Is Your Driveway A Principal Use?

by:  Greg Ricciardi

According to the  New Jersey Supreme Court, in certain circumstances the answer is yes.  On June 16, 2011, the Court held that a driveway is a principal use where, pursuant to local zoning, the driveway does not meet the definition of an accessory use.  Moreover, depending on the circumstances, you may need difficult to obtain and costly variances to get your driveway approved.  How could this happen?

The answer lies in the curious case of Nuckey v. Borough of Little Ferry Planning Bd.  These are the facts. A developer owns multiple lots and wants to build a hotel.  One of the lots has no highway access. To remedy this issue, the developer proposes to build a driveway on an adjacent lot that would continue across the corner of another lot owned by the same principals as the developer.  This proposed driveway would provide the needed highway access for the hotel.  Sounds like a simple accessory use right? Herein lies the rub. 


    The local land use ordinance in this case defines an accessory use as “ a use which is customarily incidental and subordinate to the principal use of a lot or a building and which is located on the same lot.”  Because the driveway serves a different lot, it cannot be accessory.  Therefore, the driveway is a principal use. 

This, however, is not the end of our story.  It turns out that there was a pre-existing, non-conforming use on the same lot as the proposed driveway.   As a result, the proposed driveway was deemed a second principal use and the expansion of the pre-existing, non-conforming use.  Thus the developer was required to obtain use variances pursuant to  N.J.S.A. 40:55D-70(d)(1) and  (d)(2) respectively. 

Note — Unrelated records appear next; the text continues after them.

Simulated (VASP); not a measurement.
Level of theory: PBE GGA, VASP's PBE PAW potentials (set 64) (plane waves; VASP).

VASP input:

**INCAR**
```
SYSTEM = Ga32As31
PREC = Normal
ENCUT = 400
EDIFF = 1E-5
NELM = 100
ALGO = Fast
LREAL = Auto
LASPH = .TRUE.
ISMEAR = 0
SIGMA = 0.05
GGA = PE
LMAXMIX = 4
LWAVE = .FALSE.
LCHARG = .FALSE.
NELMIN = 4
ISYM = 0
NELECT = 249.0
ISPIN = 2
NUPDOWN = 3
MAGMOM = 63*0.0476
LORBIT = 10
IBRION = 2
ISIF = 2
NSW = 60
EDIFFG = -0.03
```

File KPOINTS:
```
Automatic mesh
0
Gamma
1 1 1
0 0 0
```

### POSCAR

But wait, despite these facts, aren’t we just talking about a driveway?  Surely there must be some de minimis exception for a small driveway?  This is precisely the argument that was raised by the developer.  In fact, the de minimus argument was successful in the Appellate Division.  However, the Supreme Court reversed, concluding that the courts have never applied the de minimis rationale in considering the need for a use variance to permit an otherwise prohibited use.  Where, as here, the zoning ordinance permits only one principal use, the addition of an entirely new principal use is prohibited and, by its very nature, cannot be inconsequential. Put plainly, “[a]lthough access may be a reason for granting a variance, it is not a justification for dispensing with one. “

This case serves as a reminder that every land use matter is truly unique.  Even something as simple as a driveway, traditionally an accessory use, can turn out to be a legal conundrum.